Monday, November 29, 2010

Food Banks Struggle To Meet Demand

Carolina Food Banks Stressed By Growing Need
By MEG KINNARD - The Associated Press

While their donors continue to give generously heading into the holiday season, food bank managers throughout the Carolinas say they constantly struggle to meet the demand of more and more hungry families.

“I am very thankful that more people are becoming engaged,” said Denise Holland, executive director of Harvest Hope Food Bank in Columbia, which has seen its donor rolls and fundraising go up by 10 percent and 21 percent, respectively, this year. “Donations have not quite kept up with what the increase has been, but certainly an increase in donations is very, very helpful.”

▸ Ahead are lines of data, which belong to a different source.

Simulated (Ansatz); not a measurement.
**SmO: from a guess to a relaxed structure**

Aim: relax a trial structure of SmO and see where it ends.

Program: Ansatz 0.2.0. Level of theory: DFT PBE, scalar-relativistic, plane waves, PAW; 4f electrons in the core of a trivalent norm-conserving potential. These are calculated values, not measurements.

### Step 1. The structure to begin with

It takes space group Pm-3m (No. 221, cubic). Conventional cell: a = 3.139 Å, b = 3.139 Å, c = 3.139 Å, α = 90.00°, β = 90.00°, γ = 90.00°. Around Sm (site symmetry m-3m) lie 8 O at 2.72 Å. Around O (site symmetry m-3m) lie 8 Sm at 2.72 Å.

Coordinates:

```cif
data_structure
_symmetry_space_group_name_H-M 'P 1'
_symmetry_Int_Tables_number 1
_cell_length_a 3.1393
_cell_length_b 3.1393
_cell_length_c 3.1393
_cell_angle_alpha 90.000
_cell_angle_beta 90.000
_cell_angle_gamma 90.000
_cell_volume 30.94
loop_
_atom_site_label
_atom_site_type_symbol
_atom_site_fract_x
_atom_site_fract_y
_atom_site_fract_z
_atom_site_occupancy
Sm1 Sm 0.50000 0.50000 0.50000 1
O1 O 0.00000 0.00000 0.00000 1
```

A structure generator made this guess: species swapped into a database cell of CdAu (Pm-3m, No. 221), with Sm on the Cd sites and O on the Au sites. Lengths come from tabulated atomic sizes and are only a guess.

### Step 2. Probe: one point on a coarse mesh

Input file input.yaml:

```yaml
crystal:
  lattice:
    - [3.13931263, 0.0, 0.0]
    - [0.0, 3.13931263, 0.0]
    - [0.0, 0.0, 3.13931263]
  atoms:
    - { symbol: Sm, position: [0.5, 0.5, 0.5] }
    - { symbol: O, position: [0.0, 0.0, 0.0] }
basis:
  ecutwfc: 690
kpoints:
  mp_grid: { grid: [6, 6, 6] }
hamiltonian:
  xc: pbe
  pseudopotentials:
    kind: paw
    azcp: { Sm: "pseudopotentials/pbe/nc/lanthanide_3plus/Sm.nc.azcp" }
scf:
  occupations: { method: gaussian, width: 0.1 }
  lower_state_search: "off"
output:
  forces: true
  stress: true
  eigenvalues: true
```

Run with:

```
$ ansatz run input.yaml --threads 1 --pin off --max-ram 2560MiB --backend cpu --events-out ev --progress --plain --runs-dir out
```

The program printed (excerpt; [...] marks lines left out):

But the sheer numbers of those in need have been staggering in a state like South Carolina, where unemployment marked its second straight monthly decrease in October — 10.7 percent — but still measured the sixth-highest in the nation.

On Monday, the two emergency food pantries at Harvest Hope — which distributes food and household products to more than 400 nonprofit agencies in 20 South Carolina counties — served 750 families, a one-day record.

In the past year, Holland said the number of families served by Harvest Hope has increased by 29 percent, with more than 740,000 families served so far this year. The agency gave more than 2 million prepared meals to soup kitchens, and, in just the first nine months of this year, distributed 13 percent more pounds of food than in all of 2009.

“It really brings it full scope when everybody sees what people just like all of us are experiencing and waiting in line just to be given — they don’t have the freedom of a choice to walk into a grocery store and buy what they would like,” Holland said. “Because hunger is such a travesty, they are willing to take whatever we have that we can give to them.”

In Charleston, Lowcountry Food Bank executive director Jermaine Husser reported similar news. Particularly during the holiday season, Husser said his organization sees more giving from individuals and businesses that are able to fit generosity into their own fiscal plans.

“It’s really a tough time for those families to have to go back through this cycle again, especially around the holidays, when they’re supposed to be cheerful and giving and in that kind of spirit,” Husser said. “People who are fortunate to have a job or are fortunate to be running a small business or a corporation understand what a blessing it is to even be in this environment, the ‘new normal.’ They’re stretching as much they possibly can.”

The situation is similar in North Carolina, where the current unemployment rate mirrors national figures, down slightly to 9.6 percent in October. At Raleigh’s Catholic Parish Outreach in North Carolina, food pantry director Terry Foley said she has seen no drop-off in donations at the center, which over the month of October doled out a week’s worth of groceries to more than 8,000 people.

At Second Harvest Food Bank of Metrolina, a Charlotte-based organization that provides food for 19 counties in both Carolinas, executive director Kay Carter said her generous donors still can’t keep up with the demand.

“We haven’t seen a slowdown in the request for assistance,” said Carter. “And we’re certainly not bringing in enough donations to take care of the escalating need. I think people are giving all they can give. I think we just have a lot of people that are in a very different financial circumstance than they may have been a year ago or two years ago.”

Heartened by images of heavily laden dinner tables, family festivities and cheerful celebrations, many people may feel most generous during the sprint from the Thanksgiving to Christmas season, organizing family and friends to volunteer a shift at the soup kitchen or food pantry. Both food providers and advocates say they need that generosity to spill over into other parts of the year.

“Hunger doesn’t go away after Christmas and after Thanksgiving,” said Sue Berkowitz, executive director of the South Carolina Appleseed Legal Justice Foundation. “What I’m frustrated with is why we’re not recognizing that there are just real policy changes that are going to need to be made.”

To do that, Berkowitz encourages state-level leaders in the new year to take real strides at improving state government’s approach toward tackling hunger, even as economic times continue to be tight.

“Nobody wants to look at their child and say, ‘I’m sorry, this is all we’ve got. We’ve got to make it last for the week, and I’m not sure we can make it happen,’” Berkowitz said. “Why are we not opening our hearts and our minds that there are policies that we need to be thinking about and programs that need to be continued to be funded?”